Author: Sam Macdonald

Faced with the truth that his debts and his waistline had both ballooned out of control, Sam MacDonald devised a plan to change his life.

When Sam graduated from Yale in 1995, he watched a classmate make inroads as a head-office guy in professional baseball, another become a day-trading millionaire, and another develop connections at the Playboy Mansion. Struggling to make ends meet, he shrugged his shoulders at their success and raised a tall one to them.

It wasn't until April 2000 that Sam got his wake-up call. He weighed 340 lbs. He was flat broke. And the IRS had caught up with him.

In a desperate attempt to save himself, Sam decided to limit himself to a budget of $8 a week and 800 calories a day. He called it "The Urban Hermit Plan."
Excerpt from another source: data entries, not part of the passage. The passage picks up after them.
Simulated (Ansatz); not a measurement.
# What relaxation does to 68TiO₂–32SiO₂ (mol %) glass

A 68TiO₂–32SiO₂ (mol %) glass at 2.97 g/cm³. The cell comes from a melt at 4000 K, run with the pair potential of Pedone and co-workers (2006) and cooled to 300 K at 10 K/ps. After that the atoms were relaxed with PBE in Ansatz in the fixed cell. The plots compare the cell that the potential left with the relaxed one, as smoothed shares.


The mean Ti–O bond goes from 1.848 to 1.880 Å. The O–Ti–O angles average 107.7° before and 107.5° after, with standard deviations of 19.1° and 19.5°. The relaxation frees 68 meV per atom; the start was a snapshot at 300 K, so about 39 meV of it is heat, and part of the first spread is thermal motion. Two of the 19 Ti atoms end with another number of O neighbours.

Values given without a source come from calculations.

He thought he would do it for a month. Instead, he embarked on a bizarre year-long journey. He lost 160 pounds in the process, befriended rent-dodging trailer-park denizens, flew to Bosnia on assignment, traveled to a peace festival in a hippie van, had a run-in with Cooter from the Dukes of Hazzard, and met the woman who would later become his wife.

The Urban Hermit is a wildly hilarious story about backwoods living, as told by a man who should have known better.

Dale Farris - Library Journal

MacDonald (creative nonfiction, Univ. of Pittsburgh) shares his story of how he overcame being flat broke and stuck with unpaid taxes and huge credit-card and student-loan debt (he graduated from Yale in 1995) while being nearly alcoholic and weighing 340 pounds. In April 2000, he implemented his own plan to save his life, beginning a journey of recovery and self-discovery that readers struggling with their own weight loss or lifestyle changes will appreciate. MacDonald decided to limit himself to a budget of $8 a week and 800 calories a day, the latter mainly from lentils that the author states "taste[d] like dirt." Although he initially thought that his urban hermit plan would not last long, MacDonald in fact continued his makeover for more than a year, achieving final success in August 2001. MacDonald here reveals some of the intriguing experiences he had along the way, including befriending rent-dodging trailer-park denizens, flying to Bosnia on assignment for a community newspaper, traveling to one of the Rainbow Gathering peace festivals, and ultimately meeting the woman who would become his wife. His memoir manages to be both funny and heartfelt. Recommended for public libraries.